By assessing the state of their data, organizations can identify any gaps or challenges that need to be addressed before moving forward with AI projects. The quality and availability of data directly impact the effectiveness of AI algorithms, so understanding the data landscape is a critical first step.

Additionally, the speaker suggests that some external companies or services can assist in this evaluation, especially for organizations needing a well-established IT and data platform or more external expertise.

Her advice to external vendors/consultants and internal project leaders is to demonstrate AI’s value when talking to C-suite executives. She stresses the importance of discussing AI projects with a purpose, emphasizing tangible benefits rather than treating technology as a standalone concept. The goal is to move beyond a plug-and-play mentality and highlight the broader value that AI can bring to the organization.

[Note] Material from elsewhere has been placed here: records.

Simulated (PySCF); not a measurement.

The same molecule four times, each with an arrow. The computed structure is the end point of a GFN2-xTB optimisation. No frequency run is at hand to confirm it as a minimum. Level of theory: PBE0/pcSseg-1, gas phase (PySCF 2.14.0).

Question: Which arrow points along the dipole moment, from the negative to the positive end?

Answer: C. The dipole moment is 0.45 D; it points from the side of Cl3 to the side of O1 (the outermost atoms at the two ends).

Utilizing A Strategic 2×2 Matrix Framework to Tailor AI Strategies

Episode 3 – Balancing AI Innovation with Project Urgency

Guest: Amaresh Tripathy, SVP and Global Business Leader, Genpact

Expertise: Business and Customer Analytics, Data management

In our podcast interview with Amaresh Tripathy, Genpact’s then SVP and Global Business Leader, he begins his podcast appearance by discussing the communication challenges between business-oriented individuals and technical experts when adopting AI solutions. 

He highlights the need for “bilinguals,” referring to people who can understand both the context of the business and the technical aspects of AI. These bilingual individuals are crucial in bridging the gap and facilitating effective communication between business stakeholders and technical experts.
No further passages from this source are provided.